NB2: To qualify the above a little-- "==" will work for locating Y==mxy as the value returned will be the exact bit pattern of the maximum value found; the question would be whether there were other values approximating mxy that are close but not exactly the same that would be intended to have been found. This could happen if the population of the array were generated by slightly different routes such that one value came from reading an input file while another was computed internally; those two results could be intended to be the same value but not absolutely identical to the LSB.

RAVI on 8 Sep 2018
is ismembertol is used for floating as well as real value. universally
dpb on 8 Sep 2018
"floating" -- "real" are synonymous.
Use ismembertol for FP comparison if want to find values that are within some relative magnitude of each other but not absolutely identical to the last/least significant bit. "==" will not find any except those that are absolutely identical.
It's easy enough to demonstrate how one can end up with values that are close, but not identical, that might easily be desired to be found to be the same...
Make a 1D grid in a naive manner...
>> dx=0.2;
>> x1=zeros(1,101);for i=2:length(x1), x1(i)=x1(i-1)+dx;end
>> [x1(1), x1(end)]
ans =
0 20.0000
>>
Now someone else uses a different technique--
>> x2=linspace(0,20,101);
>> [x2(1) x2(end)]
ans =
0 20
>>
Let's compare results:
>> all(x1==x2) % they don't all compare!!!???
ans =
logical
0
>> [x1(1:10); x2(1:10)]
ans =
0 0.2000 0.4000 0.6000 0.8000 1.0000 1.2000 1.4000 1.6000 1.8000
0 0.2000 0.4000 0.6000 0.8000 1.0000 1.2000 1.4000 1.6000 1.8000
>>
They're not the same, but to the eye at command line they look alike...and we think they're supposed to represent same thing.
Now try
>> [all(ismembertol(x1,x2)) all(x1==x2)]
ans =
1x2 logical array
1 0
>>
so within default tolerances, they are "close enough".
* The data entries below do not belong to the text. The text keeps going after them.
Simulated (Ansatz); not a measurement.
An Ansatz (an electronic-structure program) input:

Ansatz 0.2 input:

How many are identical out of the total--
>> sum(x1==x2) % only 12 are actually the same, identically...
ans =
12
>> max(abs(x1-x2)) % how big is largest difference?
ans =
3.9080e-14
>> max(abs(x1-x2))/eps(20)
ans =
11
>>
So, the difference is about 11X the difference between the closest neighboring FP values that could be stored in a double but just using find won't return but a handful when one might expect should return the full set if weren't aware how the two were calculated by different techniques--the first compounds the rounding error in adding the approximate value of 0.2 as stored internally so the rounding approximation accumulates over the series while linspace uses a technique to match the two endpoints as closely as possible (which are exact being representable integers in this case) and splits the error along the way.